Wednesday, 1 August 2012

Notes on a cemetery..

I always found the sight of cemeteries appealing.
One might rush into a conclusion that I am morbid, but truth is far from that.
Cemeteries can be fascinating. They represent the culture and the beliefs of a religion and of individuals and blah blah blah..
I could say so much about their significance culturally but in the end what draws me into these places is always the calmness. There is a sensation of peace and loneliness that leads to deeper thoughts. Thoughts of our transient nature, of impermanence, of life and death, of wishes, of time.
Monks and philosophers used to keep rooms with view of cemeteries or they kept in their room objects reminding of death.
"Memento mori" they called it. Quoting Wikipedia: "[it is] a Latin phrase translated as "Remember your mortality", "Remember you must die" or "Remember you will die".It refers to a genre of artworks that vary widely but which all share the same purpose: to remind people of their mortality.."
And remembering our mortality is -opposed to what most people believe- the start of the most fulfilled and rich life. For knowing how to die is knowing how to live.
Being aware of how short and unpredictable life is, lets us appreciate the moments. Prompts us not to keep malice between each other, because what today angers us in aspect of death it means nothing, while love and kindness means everything.
Would you keep being angry at your partner if you knew you would never see him the next day? No.
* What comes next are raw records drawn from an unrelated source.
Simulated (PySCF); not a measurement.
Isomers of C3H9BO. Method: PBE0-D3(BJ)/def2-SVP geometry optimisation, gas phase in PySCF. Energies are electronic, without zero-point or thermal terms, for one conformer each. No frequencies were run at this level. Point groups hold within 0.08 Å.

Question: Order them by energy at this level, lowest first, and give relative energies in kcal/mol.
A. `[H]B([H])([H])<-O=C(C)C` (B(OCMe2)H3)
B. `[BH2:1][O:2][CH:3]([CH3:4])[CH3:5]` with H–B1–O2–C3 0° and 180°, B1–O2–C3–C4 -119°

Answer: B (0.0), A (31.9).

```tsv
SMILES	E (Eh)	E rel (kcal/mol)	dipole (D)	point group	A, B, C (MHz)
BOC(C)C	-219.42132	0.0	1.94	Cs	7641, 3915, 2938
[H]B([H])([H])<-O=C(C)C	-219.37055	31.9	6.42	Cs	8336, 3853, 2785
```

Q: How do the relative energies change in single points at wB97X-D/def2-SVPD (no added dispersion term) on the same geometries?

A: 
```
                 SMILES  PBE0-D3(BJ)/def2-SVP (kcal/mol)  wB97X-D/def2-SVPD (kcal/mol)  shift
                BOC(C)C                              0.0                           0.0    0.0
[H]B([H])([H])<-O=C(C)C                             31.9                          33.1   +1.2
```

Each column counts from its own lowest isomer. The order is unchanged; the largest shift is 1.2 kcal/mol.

Would you cry and be depressed over what a client shouted at you at work if you knew you had only a month left to live? No
My favorite psychiatrist-author ,Irvin Yalom, says :"Although the physicality of death destroys man, the idea of death saves him".
In the end, conscience is what separates us from animals, and knowledge is our burden and our privilege as a species, as God's image creatures and as individuals.